Nation’s First International Center for East Asian Archaeology and Cultural History Established at BU

in College and Graduate School of Arts and Sciences, News Releases, Science & Technology
September 22nd, 1999

Contact: Shauna LaFauci, | slafauci@bu.edu

(Boston, Mass.) — Boston University has won a $750,000 grant from the Henry Luce Foundation to establish the International Center for East Asian Archaeology and Cultural History, the first such center at an American university. Established jointly in the Departments of Archaeology and Anthropology at B.U., the Center will seek to promote a broad range of collaborative projects and outreach programs at a time when the pressures of change and modernization are threatening East Asia’s cultural resources and scholars’ ability to learn more about this key area of the world. The Center’s focus will include Central Asia, Siberia, Korea, Japan, China, and mainland Southeast Asia.

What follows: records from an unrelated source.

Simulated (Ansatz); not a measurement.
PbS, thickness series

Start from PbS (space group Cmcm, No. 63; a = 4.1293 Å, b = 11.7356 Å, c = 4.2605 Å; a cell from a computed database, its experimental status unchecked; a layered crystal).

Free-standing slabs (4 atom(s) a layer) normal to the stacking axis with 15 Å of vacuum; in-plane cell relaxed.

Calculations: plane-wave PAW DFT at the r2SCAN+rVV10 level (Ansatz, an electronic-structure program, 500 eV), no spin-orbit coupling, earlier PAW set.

“There are huge areas of East and Southeast Asia that are very little known archaeologically, and it’s tantalizing to think about what lies ahead,” says Dr. Robert Murowchick, director of the new Center. “As new opportunities open up for real collaboration between Asian and Western scholars and students, our understanding of Asian cultural development will be greatly increased.”

For the past fifty years, language barriers, strong nationalistic movements, and strict government control of archaeological work has largely excluded Western archaeologists from active participation in research design and fieldwork. While foreign participation has long been encouraged in archaeological work in certain areas, such as Taiwan and Thailand, strict regulations in China and elsewhere have made it difficult for Western scholars and students to play an active role. That began to change in the early 1990s, when changes in China’s antiquities and archaeology regulations opened up new opportunities for collaborative projects there.

The first generation of joint projects, which included museum conservation training programs, regional archaeological surveys, and the excavation of Paleolithic, Neolithic, and Bronze Age sites, has shown the potential for enormous benefits for both sides. East Asian researchers are learning modern Western methods of excavation, analysis, and interpretation, while Western scholars and students are drawing upon the enormously rich field experience of their East Asian colleagues. This increasingly close collaboration is allowing scholars to develop exciting new models of cultural development based on the East Asian data. “The coming decades are very bright indeed for students interested in Asian archaeology,” says Murowchick. “An undergraduate today could conceivably make the find of the century ten or twenty years down the road.”

The establishment of the new Center comes at a critical time, according to Murowchick, who sees the cultural heritage of the region at an important crossroad. “There is a new sense of urgency among scholars regarding archaeological work throughout East Asia because there is so much that threatens it: rapid urban expansion brings new roads, dams, highways, and apartment complexes, not to mention extensive illegal looting of sites and lack of funding for cultural preservation. Innumerable sites have already been lost, and many more are threatened. Entire ancient cities lie buried and may never be excavated.” At the same time, there are now multiple avenues for American and other Western students and scholars to work closely with the East Asian archaeological community. “With these unprecedented opportunities for collaborative field projects, we hope that a new awareness of the cultural riches of East Asia can be encouraged.”

The Center will pursue four interrelated goals: field research, publications, teaching and public outreach. Unlike many traditional academic centers, the Center will use its specialized library and broad network of affiliated scholars as an open resource for a wide spectrum of international scholars and students of archaeology, anthropology, history, art history, religion, and museum studies. It will also serve elementary and secondary school educators, the media, and the interested public.

Beyond its immediate role in archaeological research, the Center will nurture people-to-people relations at a time when diplomatic relations are sometimes strained. “In an era of global nationalism, people are turning to the past to validate current policies,” says Thomas Barfield, chairman of the anthropology department at B.U. “Unprecedented access to the East Asian archaeological sites as well as opportunities for dialogue with the finest scholars in this field will contribute to cultural understanding for the future.”